Sweden’s online-payments firm Klarna started operations in the United States only five months ago, but already it is making itself felt in the highly competitive business of serving U.S. e-commerce merchants.
By early January, nearly 20 retailers had signed up for the company’s streamlined checkout service, including big sellers Overstock.com and Shoes.com. That’s shy of the 50 or so the company expected by year’s end, but not a bad start after a Sept. 1 launch. And close to 1 million consumers have used the service, ringing up sales at a current annual run rate of $1 billion.
Meanwhile, more payment options are on the way. “This year, you’ll see us scale aggressively in terms of the number of merchants and options for consumers,” says Brian Billingsley, chief executive of Columbus, Ohio-based Klarna North America.

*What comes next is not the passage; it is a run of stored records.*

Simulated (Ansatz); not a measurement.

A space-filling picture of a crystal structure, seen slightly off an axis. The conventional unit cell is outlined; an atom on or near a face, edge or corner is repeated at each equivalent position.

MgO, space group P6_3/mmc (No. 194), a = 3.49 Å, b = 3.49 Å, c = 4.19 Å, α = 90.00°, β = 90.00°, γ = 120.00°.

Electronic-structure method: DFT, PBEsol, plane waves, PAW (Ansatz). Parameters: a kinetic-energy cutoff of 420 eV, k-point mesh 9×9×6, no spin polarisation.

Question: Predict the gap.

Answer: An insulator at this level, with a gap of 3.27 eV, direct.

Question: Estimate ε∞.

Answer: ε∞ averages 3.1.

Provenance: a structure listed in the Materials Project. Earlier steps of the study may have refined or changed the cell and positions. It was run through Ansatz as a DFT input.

Klarna counts on frictionless checkout to boost usage, especially on mobile sites, where abandonment rates soar when users must type out streams of information. To use the service, consumers enter an email address and a Zip Code for identification. That links them to a wallet that stores credit and debit card credentials, though Billingsley says bank-account transfers via the automated clearing house and proprietary credit cards are coming in the second quarter.
For each transaction, Klarna pays the merchant within a couple of days and then bills the consumer, who has fully 14 days to pay Klarna. That appeals to buyers who want to try out products before they pay for them, Billingsley says.
Merchants pay what amounts to a discount fee for each transaction. The current rack rate is 3.5% plus 30 cents, though bigger sellers pay less. In return, Klarna handles credit risk, fraud prevention, and chargebacks. Also, merchants should see lower abandonment rates, the company says.
Klarna is not alone in this business, but the U.S. market is wide. “There’s certainly a niche—maybe a pretty big niche—in e-commerce for low-friction payments and low-friction credit,” notes Eric Grover, principal at Intrepid Ventures, a Minden, Nev.-based consultancy that follows payments, in an email message.
The streamlined checkout is particularly important as e-commerce increasingly moves to mobile devices, though here Klarna is up against rivals that recognize the same thing. A number of gateways and processors have recently introduced fast-checkout routines to keep mobile users from walking away from transactions.
A prominent example is PayPal Holdings Inc.’s One Touch technology, which allows PayPal users to buy with a single click. As of October, 1 million merchants globally, and half of the Internet Retailer 500 merchants, were offering One Touch, and some 7 million consumers were using it.
Despite its fast start, “Klarna will find electronic payments in the U.S. in 2016 a tougher slog than Sweden a decade ago,” observes Grover. “Online and mobile-commerce payments friction is being reduced by a host of open, in-app, and closed digital wallets. Offering instant credit based on limited payee and purchase data is interesting, but not unique.”
But, competition or not, Billingsley sees no slowdown for Klarna in America. Last fall, for its first U.S. Black Friday and Cyber Monday, “we blew past our goals” for volume, he says.
Privately held, Klarna has achieved a $2.25 billion valuation, based on its most recent funding round. That ranks the company among the so-called unicorns, private tech companies that are worth $1 billion or more. But unlike many such firms, Klarna eschews the region where much of the tech money is.
“We not in Silicon Valley,” says Billingsley, whom Klarna recruited from Alliance Data Systems Corp., a major processor for private-label credit cards. “There are some distractions to being there. We want to be current. We want to be mentioned. But we want to stay focused on the long term.”